In this Book


Humanesis critically examines central strains of posthumanism, searching out biases in the ways that human–technology coupling is explained. Specifically, it interrogates three approaches taken by posthumanist discourse: scientific, humanist, and organismic. David Cecchetto’s investigations reveal how each perspective continues to hold on to elements of the humanist tradition that it is ostensibly mobilized against. His study frontally desublimates the previously unseen presumptions that underlie each of the three thought lines and offers incisive appraisals of the work of three prominent thinkers: Ollivier Dyens, Katherine Hayles, and Mark Hansen.
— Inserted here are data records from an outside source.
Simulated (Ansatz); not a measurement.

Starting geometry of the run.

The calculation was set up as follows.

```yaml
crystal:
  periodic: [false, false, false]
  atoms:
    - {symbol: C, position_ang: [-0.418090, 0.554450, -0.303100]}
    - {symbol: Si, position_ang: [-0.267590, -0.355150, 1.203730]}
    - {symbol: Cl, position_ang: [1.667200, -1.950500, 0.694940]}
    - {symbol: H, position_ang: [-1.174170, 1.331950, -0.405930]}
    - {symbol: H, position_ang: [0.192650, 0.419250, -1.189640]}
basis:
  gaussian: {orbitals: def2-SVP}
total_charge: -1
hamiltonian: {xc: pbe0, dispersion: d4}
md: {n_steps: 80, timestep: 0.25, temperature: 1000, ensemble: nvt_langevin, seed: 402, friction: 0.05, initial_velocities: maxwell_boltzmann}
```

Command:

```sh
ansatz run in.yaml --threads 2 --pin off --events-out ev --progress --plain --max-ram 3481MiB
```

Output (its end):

To materially ground the problematic of posthumanism, Humanesis interweaves its theoretical chapters with discussions of artworks. These highlight the topos of sound, demonstrating how aurality might produce new insights in a field that has been dominated by visualization. Cecchetto, a media artist, scrutinizes his own collaborative artistic practice in which he elucidates the variegated causal chains that compose human–technological coupling.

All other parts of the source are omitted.